First, browse the Function Summary Report, making sure it is sorted by the execution time by clicking the Total Time column. Then follow the link for the top-level function (which should be `pctdemo_aux_profdistarray`) to see the Function Detail Report.

The Busy Line Table in the Function Detail Report

Each MATLAB function entry has its own Busy Line table, which is useful if you want to profile multiple programs or examples at the same time.

• In the Function Detail Report, observe the communication information for the executed MATLAB code on a line-by-line basis.

• Compare profiling information using the Busy Line table. Click Compare max vs. min TotalTime. Observe the Busy Line table and check to see which line numbers took the most time by sorting the time field using the drop-down list. There are no for-loops in this code and no increasing complexity as you saw in the previous Profiling Parallel Work Distribution example. However, there still is a large difference in computation load between the labs. Look at the `sqrt( sin( D .* D ) );` line.

Despite the fact that no communication is required for this element-wise operation, the performance is not optimal, because some labs do more work than others. In the second row, (`D*D*D`), the total time taken is the same on both labs. However, the Data Rec and Data Sent columns show a large difference in the amount of data sent and received. The time taken for this `mtimes` is similar on all labs, because the codistributed array communication implicitly synchronizes all the labs.

In the ninth column (from the left) of the Busy Line table, a bar shows the percentage for the selected field (using the Sort busy lines list box). These bars can also be used to visually compare Total Time, and Data Sent or Data Received of the main and comparison labs.

Observing Codistributed Array Operations in Plot View

If you click the relevant function name and are in the Function Detail Report, you get more specific information about a codistributed array operation.

• To get the inter-lab communication data click `Plot All PerLab Communication`. In the first figure, you can see lab 1 transferring the most amount of data, and the last lab (lab 12) transferring the least amount of data.

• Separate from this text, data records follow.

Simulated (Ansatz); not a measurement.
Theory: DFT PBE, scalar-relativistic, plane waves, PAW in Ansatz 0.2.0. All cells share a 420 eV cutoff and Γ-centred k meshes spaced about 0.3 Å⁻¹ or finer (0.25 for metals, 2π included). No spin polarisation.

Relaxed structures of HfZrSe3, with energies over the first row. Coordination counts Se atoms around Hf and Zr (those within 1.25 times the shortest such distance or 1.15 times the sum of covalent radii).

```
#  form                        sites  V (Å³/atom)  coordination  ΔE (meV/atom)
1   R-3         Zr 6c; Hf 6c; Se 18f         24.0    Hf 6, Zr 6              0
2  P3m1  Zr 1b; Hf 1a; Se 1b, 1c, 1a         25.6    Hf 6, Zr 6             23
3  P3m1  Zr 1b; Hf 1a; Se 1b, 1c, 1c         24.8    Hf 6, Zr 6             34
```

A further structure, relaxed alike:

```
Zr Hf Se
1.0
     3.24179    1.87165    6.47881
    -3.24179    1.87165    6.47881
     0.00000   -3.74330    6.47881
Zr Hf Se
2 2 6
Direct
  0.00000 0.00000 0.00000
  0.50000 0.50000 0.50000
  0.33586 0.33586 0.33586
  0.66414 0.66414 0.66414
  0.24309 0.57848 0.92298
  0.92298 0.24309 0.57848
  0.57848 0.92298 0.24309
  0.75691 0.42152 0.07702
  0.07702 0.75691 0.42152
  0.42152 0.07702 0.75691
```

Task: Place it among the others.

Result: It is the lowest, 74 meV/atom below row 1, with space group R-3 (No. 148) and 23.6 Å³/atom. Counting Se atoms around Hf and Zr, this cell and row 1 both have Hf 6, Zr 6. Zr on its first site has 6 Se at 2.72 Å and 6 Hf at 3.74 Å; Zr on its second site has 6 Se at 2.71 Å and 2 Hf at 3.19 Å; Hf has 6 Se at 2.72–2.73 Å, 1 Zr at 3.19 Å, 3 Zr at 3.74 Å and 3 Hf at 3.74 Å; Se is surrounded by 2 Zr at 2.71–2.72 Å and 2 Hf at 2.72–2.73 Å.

• To go back to the Function Summary Report, click Home and then click on the `pctdemo_aux_profdistarray` link to view the Busy Line table again.

Using the comparisons, you can also see the amount of data communicated between each lab. This is constant for all labs except for the first and last labs. When there is no explicit communication, this indicates a distribution problem. In a typical codistributed array `mtimes` operation, labs that have the least amount of data (e.g., lab 1) receive all the required data from their neighboring labs (e.g., lab 2).